Partially pooled beta binomial model

meera · April 8, 2019, 3:22am

Context for the model: I have total n_b experiments. For each experiment, the goal is to infer the true fraction of the column named y. For this I have replicate kind of data measurements for each experiment. However the number of replicates for each experiment are different, so we tried to pool the variance across experiments. We try to achieve this hierarchically by putting a gamma prior on the parameter for the distribution of dispersion kappa.

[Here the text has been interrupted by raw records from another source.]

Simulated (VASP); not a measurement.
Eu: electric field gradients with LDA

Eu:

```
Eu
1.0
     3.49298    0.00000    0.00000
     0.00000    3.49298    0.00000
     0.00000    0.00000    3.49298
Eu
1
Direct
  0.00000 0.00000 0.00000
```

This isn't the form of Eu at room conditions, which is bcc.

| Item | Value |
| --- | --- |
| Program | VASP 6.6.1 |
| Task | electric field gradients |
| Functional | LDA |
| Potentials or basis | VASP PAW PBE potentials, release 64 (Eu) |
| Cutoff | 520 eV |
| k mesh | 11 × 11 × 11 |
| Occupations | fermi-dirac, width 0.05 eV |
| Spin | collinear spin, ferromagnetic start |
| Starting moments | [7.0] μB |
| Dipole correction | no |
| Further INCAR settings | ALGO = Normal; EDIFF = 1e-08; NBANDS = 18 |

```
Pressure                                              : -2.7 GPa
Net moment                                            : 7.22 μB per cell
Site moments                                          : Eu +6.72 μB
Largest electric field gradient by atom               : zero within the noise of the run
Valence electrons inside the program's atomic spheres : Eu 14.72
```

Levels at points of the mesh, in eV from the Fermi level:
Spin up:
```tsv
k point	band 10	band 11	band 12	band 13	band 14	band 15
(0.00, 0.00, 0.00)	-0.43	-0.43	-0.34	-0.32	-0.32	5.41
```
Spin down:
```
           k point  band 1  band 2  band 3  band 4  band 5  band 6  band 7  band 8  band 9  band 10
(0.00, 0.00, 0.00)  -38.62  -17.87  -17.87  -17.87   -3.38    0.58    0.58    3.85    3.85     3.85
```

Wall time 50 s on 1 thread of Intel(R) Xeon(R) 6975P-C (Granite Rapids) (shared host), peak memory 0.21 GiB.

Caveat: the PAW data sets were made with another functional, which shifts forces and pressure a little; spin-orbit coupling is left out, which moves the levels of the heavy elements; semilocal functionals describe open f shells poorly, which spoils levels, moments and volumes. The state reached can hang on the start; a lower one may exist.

I have the following stan model.
Attached is also the snippet of how the input data looks. (

)

data {
     int<lower=0> N_ ;  //number of data points or number of rows in input dataset
     int<lower=0> n_b ; //number of unique experiments in dataset 
     int<lower=0, upper=n_b> condID[N_]; // vector that gives same identity to the measurements  of same experiment
     int<lower=0> y[N_];       // observed data
     int<lower=0> n[N_];       
}
parameters {
     vector<lower = 0, upper = 1>[n_b] mu;
     vector<lower = 0>[n_b] kappa;
     real<lower = 0> tau;
}
transformed parameters {
    vector<lower=0>[n_b] alpha;
    vector<lower=0>[n_b] beta;
    alpha= kappa .*  mu ;
    beta= kappa - alpha;
 }
model {
    tau ~ gamma(3,0.1);  // causes partial pooling of the dispersion 
    mu ~ uniform(0, 1);
    kappa ~ exponential(tau); 
    
    for(i in 1:N_){

      y[i] ~ beta_binomial(n[i], alpha[ condID[i] ], beta[ condID[i] ]) ;
      }
}

Here are my questions.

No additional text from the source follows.